It is happening again. Lawyers who don’t know anything about data analysis make a request (often an official open records request) for information from agencies. Then, because I have gotten a reputation for analyzing public data and making it reveal previously-unseen patterns, they dump it on me and ask me to analyze it. Some years ago the request was for information on the racial breakouts of juvenile arrests for misdemeanors and citations — the person making the request assumed without asking that information about felonies already existed. That request yielded a pile of printouts of incomparable information from a dozen different agencies, including hundreds of pages of printouts listing all juvenile arrests in the central city. (I dealt with that by giving the data entry job to freshmen in a “research experience” program; it was a good experience for them, even though the data was of limited value.)
This time the request vaguely asked for information on the racial breakouts of arrests and traffic stops and was sent to the two dozen law enforcement agencies in the county. They sent me the responses yesterday. Six agencies responded with spreadsheets that are all in the same format, which includes the breakouts by race for 64 offense groups and five citation/stop categories. The two biggest agencies responded with dumps of all charges: to turn them into the appropriate counts, you first need to collapse the charges down to incidents (as the same person can have multiple charges in an arrest or traffic stop) using the date and time of the contact and the date of birth of the offender, following some sort of protocol for which offense to treat as the “most serious” offense, and then collapse the zillions of specific offenses into a smaller number of categories. Of course there is no crosstalk file for linking the specific offenses into either the 64 standard categories used by the six agencies that used the same format nor the Uniform Crime Reports categories nor the severity code, nor did the agencies include these fields in their data dump, even though they must have that information for their own needs. The most passive aggressive agency did not even include the offense description field, just the statute number. The rest of the agencies responded in a wide variety of ways, including PDFs of pie charts of the racial breakouts of traffic stops, counts by race that summed across arrests and traffic stops, or emails that said “everyone we arrested was white” (no counts given).

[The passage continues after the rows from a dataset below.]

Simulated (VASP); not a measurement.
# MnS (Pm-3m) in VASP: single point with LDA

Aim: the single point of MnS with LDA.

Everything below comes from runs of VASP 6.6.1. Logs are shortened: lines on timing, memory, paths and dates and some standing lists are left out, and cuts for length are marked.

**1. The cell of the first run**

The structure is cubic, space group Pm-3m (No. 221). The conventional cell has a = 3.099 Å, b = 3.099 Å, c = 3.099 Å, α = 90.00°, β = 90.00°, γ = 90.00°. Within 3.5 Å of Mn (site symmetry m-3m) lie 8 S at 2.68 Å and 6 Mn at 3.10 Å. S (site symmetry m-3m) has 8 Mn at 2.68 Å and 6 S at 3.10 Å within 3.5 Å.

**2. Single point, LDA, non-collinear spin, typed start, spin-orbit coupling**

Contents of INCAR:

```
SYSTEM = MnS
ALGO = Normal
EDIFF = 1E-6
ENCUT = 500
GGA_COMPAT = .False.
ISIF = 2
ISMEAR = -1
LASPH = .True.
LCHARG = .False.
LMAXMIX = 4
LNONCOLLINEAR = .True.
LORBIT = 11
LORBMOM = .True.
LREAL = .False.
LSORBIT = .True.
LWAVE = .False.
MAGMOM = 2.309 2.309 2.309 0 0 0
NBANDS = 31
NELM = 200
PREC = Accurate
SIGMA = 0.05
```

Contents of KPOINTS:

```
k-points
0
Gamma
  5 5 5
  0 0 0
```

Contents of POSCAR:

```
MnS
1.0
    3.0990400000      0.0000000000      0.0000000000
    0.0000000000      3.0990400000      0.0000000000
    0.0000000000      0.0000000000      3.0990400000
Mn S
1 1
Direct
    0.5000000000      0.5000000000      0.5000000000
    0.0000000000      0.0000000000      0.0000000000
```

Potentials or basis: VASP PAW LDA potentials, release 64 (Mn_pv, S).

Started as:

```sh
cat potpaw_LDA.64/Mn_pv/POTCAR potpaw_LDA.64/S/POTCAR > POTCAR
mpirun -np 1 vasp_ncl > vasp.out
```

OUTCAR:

UPDATE 7/29: One agency actually sent a VIDEO with slides of their report that rotate in 3-D space and a voice-over describing was was on each page. I am not kidding!
The lawyers don’t understand why I’m saying it isn’t worth my time to try to “analyze” this mess. They say, “We asked for it, it will look bad if we don’t include the results in the report.” And they can’t understand why I can’t get it done by next week, when the draft report is due.